Feb 10, 2006

Look full in his wonderful face

The title today comes from one of my favorite hymns Turn Your Eyes Upon Jesus written in 1922 by Helen Limmel.
More about the link, below.


Sometimes we're given a choice to see a miracle or see a myth.

As the Olympic games get underway in Turin, I got to thinking about one such debate I used to spend a lot of time on. My first encounter was at my Grandma's Baptist church where I found a book on the subject, my subsequent encounters have been much deeper in thought and much closer to the action...


Of the many things I can say affirm me in ministry none are more rewarding than the interesting people I get to meet. Once such man I was fortunate enough to have come into contact with is Dan Scavone. Now to Dan I was just the Youth Leader at the church and to me he was just the Grandpa of DJ, but whether he knew it or not, his passion has always been a fascination of mine.

Because Dr. Dan Scavone, Professor Emeritus at USI is one of the foremost experts on the Shroud of Turin.

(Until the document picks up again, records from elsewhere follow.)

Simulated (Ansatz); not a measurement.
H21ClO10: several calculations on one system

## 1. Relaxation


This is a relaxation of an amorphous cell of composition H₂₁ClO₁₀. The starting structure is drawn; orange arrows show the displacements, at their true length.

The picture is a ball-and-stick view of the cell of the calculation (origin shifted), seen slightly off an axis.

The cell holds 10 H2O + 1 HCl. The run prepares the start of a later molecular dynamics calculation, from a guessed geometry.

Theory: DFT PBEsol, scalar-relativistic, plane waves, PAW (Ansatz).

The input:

As if daring you to imagine it true, www.shroud.com, the website I found most useful and linked above begins this way:

The Shroud of Turin is a centuries old linen cloth that bears the image of a crucified man. A man that millions believe to be Jesus of Nazareth. Is it really the cloth that wrapped his crucified body, or is it simply a medieval forgery, a hoax perpetrated by some clever artist? Modern science has completed hundreds of thousands of hours of detailed study and intense research on the Shroud. It is, in fact, the single most studied artifact in human history, and we know more about it today than we ever have before. And yet, the controversy still rages.



Much of living becomes a battle between our rational understanding of how life proceeds and our need to find meaning and mystery within it. For many, and the internet is full of them, the Shroud of Turin must be a hoax or fraud because it cannot be proved conclusively otherwise. These are people who think without feeling. For many others also sizable and present in cyberspace, the Shroud of Turin must be a blessed artifact, indeed the most blessed artifact, because science can also not prove this impossible either. These people feel but do not think.

I'll admit I am primarily a thinker, needing proof of things, even if I want to believe them. Sometimes my thinking side gets so full I exhaust myself and come to the simple conclusion...why not?

Here's the case against the Shroud of Turin

Arguments and evidence cited against a miraculous origin of the shroud images include a letter from a medieval bishop to the Avignon Pope claiming personal knowledge that the image was cleverly painted to gain money from pilgrims; radiocarbon tests in 1988 that yielded a medieval timeframe for the cloth's fabrication; and analysis of the image by microscopist Walter McCrone, who concluded ordinary pigments were used.

One website that has a ton of information on the Shroud from a skeptical view can be found here: http://www.freeinquiry.com/skeptic/shroud/

The case for the Shroud

Arguments and evidence cited for the shroud's being something other than a medieval forgery include textile and material analysis pointing to a 1st-century origin; the unusual properties of the image itself which some claim could not have been produced by any image forming technique known before the 19th century; objective indications that the 1988 radiocarbon dating was invalid due to improper testing technique; and repeated peer-reviewed analyses of the image mode which flatly contradict McCrone's assertions.

One website that lays out the evidence in a persuasive way can be found here: http://historian.net/shroud.htm

For my part I am both inspired and disappointed by the evidence. It seems this cloth could not have existed so long ago, but then so much points toward it being exactly that old. What is clear to me is that it is definitely the picture of a man who was wounded and buried in a formal way. It seems to me that he has bled from the wrists, feet, side, and brow. Sounds familiar. While I don't think we'll ever know I do think some things can be chosen by the gut. I invite you to peruse these two websites and the webiste I linked by clicking the title. Ultimately it comes to this...

Sometimes we're given a choice to see a miracle or see a myth.

I have never heard whether Dr. Scavone thinks the Shroud is real or fake. His 1989 book The Shroud of Turin: Opposing Viewpoints only speaks to both sides of the debate. Having met him, however, I would guess he is a man that only devotes a lifteime of work to something that brings him hope.



And while I am a man of thoughts and thinking I am also a man of hope, a man of faith, and I can't help but thinking this moment...why not?